NC Farm Act expands what qualifies as farming activity
Published 8:59 pm Monday, September 18, 2017
COLUMBUS – More Polk County farms may be able to qualify to enter the present use value program for tax relief thanks to a new North Carolina Farm Act that was approved by the state over the summer.
The Polk County Board of Commissioners met Sept. 5 and heard a presentation from county attorney Jana Berg about what the new law means.
Berg said on July 12, N.C. Governor Roy Cooper signed into law the NC Farm Act, effective immediately, that changed some laws in respect to farms and provided some tax relief.
The law increases property that is eligible for present use value by including within the required $1,000 worth of gross annual income from farming activities, fees generated from renting pastureland. The new law also now includes the sale of bees or products derived from beehives, other than honey. Honey production already qualifies for the present use program.
Berg said in other words, if you didn’t previously qualify, yet you rented your pastureland for horses or livestock to graze on your property and you generate at least $1,000 per year in income, you could now qualify.
The present use value program still requires there be at least 10 acres and the farming activity that generates income has to have been done for at least three years in order to qualify.
Berg said the 10 acres of property is still a requirement but it does not have to be contiguous land.
Another benefit to farms with the new law is it exempts farm buildings from zoning regulations.
New or existing residences that are constructed to the building code and are occupied by the owner, lessee or the operator of a farm and other buildings or structures that are sheltering or supporting the farm use and operations, are exempt from zoning regulations, according to the law.
“Let’s say you had a run-in shed and you previously had problems meeting setback requirements where you had buildings that housed farming equipment,” Berg said.
Residences that are built to the building code and other structures (other structures don’t have to be built to the building code) do not have to meet zoning requirements any longer, Berg said.
“This is all fascinating,” commissioner Ray Gasperson said.
Gasperson said if he built a shed, as his farm is currently in the present use value program, he could build it up to his property line.
Berg said Gasperson is exempt from the zoning regulations, but someone in a subdivision may have other regulations.
“So, for example, your zoning regulations required a vegetative buffer around a particular use but it was a farm use,” Berg said. “You wouldn’t have to put (the buffer) there.”
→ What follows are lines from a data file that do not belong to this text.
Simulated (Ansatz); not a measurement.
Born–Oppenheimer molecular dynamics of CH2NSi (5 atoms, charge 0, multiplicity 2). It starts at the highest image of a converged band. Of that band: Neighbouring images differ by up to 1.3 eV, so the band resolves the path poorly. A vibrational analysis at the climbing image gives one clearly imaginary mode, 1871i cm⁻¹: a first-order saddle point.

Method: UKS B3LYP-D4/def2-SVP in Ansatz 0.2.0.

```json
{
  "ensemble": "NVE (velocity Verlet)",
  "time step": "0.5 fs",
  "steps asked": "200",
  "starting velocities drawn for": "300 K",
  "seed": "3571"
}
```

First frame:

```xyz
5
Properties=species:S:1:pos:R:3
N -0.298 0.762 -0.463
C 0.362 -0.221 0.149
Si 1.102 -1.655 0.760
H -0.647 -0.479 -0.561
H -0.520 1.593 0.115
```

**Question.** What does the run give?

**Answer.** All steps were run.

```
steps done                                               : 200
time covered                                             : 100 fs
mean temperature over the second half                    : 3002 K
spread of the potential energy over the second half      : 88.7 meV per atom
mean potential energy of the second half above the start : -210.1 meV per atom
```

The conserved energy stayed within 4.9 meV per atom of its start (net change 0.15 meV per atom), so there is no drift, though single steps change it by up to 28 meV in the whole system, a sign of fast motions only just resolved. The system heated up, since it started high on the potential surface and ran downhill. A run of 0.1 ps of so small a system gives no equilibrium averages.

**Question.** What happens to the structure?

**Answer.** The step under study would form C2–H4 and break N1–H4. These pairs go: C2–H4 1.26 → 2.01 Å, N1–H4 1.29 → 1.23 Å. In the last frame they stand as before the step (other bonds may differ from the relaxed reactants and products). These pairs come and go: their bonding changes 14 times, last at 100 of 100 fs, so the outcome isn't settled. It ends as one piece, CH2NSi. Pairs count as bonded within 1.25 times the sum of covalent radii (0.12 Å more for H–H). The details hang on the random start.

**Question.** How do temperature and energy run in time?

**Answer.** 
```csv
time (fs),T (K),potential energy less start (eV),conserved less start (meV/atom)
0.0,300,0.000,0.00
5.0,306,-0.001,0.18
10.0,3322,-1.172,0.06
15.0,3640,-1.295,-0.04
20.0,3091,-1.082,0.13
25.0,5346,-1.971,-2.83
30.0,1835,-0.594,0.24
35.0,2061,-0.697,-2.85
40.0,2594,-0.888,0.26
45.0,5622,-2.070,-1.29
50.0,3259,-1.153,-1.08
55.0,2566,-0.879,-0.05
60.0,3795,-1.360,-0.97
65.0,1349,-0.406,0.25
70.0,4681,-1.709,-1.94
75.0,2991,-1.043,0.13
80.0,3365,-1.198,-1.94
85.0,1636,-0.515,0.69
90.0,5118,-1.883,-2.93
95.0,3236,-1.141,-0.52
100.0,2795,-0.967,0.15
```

Berg said a farm that’s enrolled in the present use value program or a farm that has a qualified farmer’s sales tax exemption, those structures don’t have to following the zoning codes.
The $1,000 per year gross income now includes from the sale of agriculture products produced from the land, grazing fees for livestock or sale of bees or products derived from bee hives other than honey.
Gasperson said people need to remember it takes three years to get into the present use value program.
Berg said a farm needs to have three years’ worth of income meeting the requirement to fit the program.
“You have to show $1,000 worth of income from a qualified farm activity for a three-year period to be enrolled in the present use value program,” said Berg. “So people need to be aware come January, if they have prior years’ income, including grazing fees, which is new, or selling products from bees, which is also new, that you can now qualify with those two new forms of income to meet that present use value.”
Other farming activities that qualify for the income requirement for the present use value program include activities like weddings on an already established farm.
The new law defines agri-tourism as farming, ranching, natural activities or attractions, including but not limited to weddings, receptions, meetings, demonstrations of farm activities, meals and other events that are taking place on a farm because of its farm or rural status. That doesn’t mean someone can build a barn specifically to hold weddings, but if a farm decided to use a barn to hold weddings, receptions or meetings, that income would now qualify.
Berg said this is good news for Polk County because in the past when the county went through the revaluation process, a lot of property owners were harmed by increasing property values.
And a lot of those property owners may have qualified for the present use value program because they leased their property for grazing.
“So, (Polk County Commissioners) actually submitted a resolution to the state asking for some tax relief,” Berg said, “and I don’t know that this is in response to that, but we got something. So, I’m really pleased with that.”
More information about the present use value program in Polk County can be found at polknc.org under the tax department page.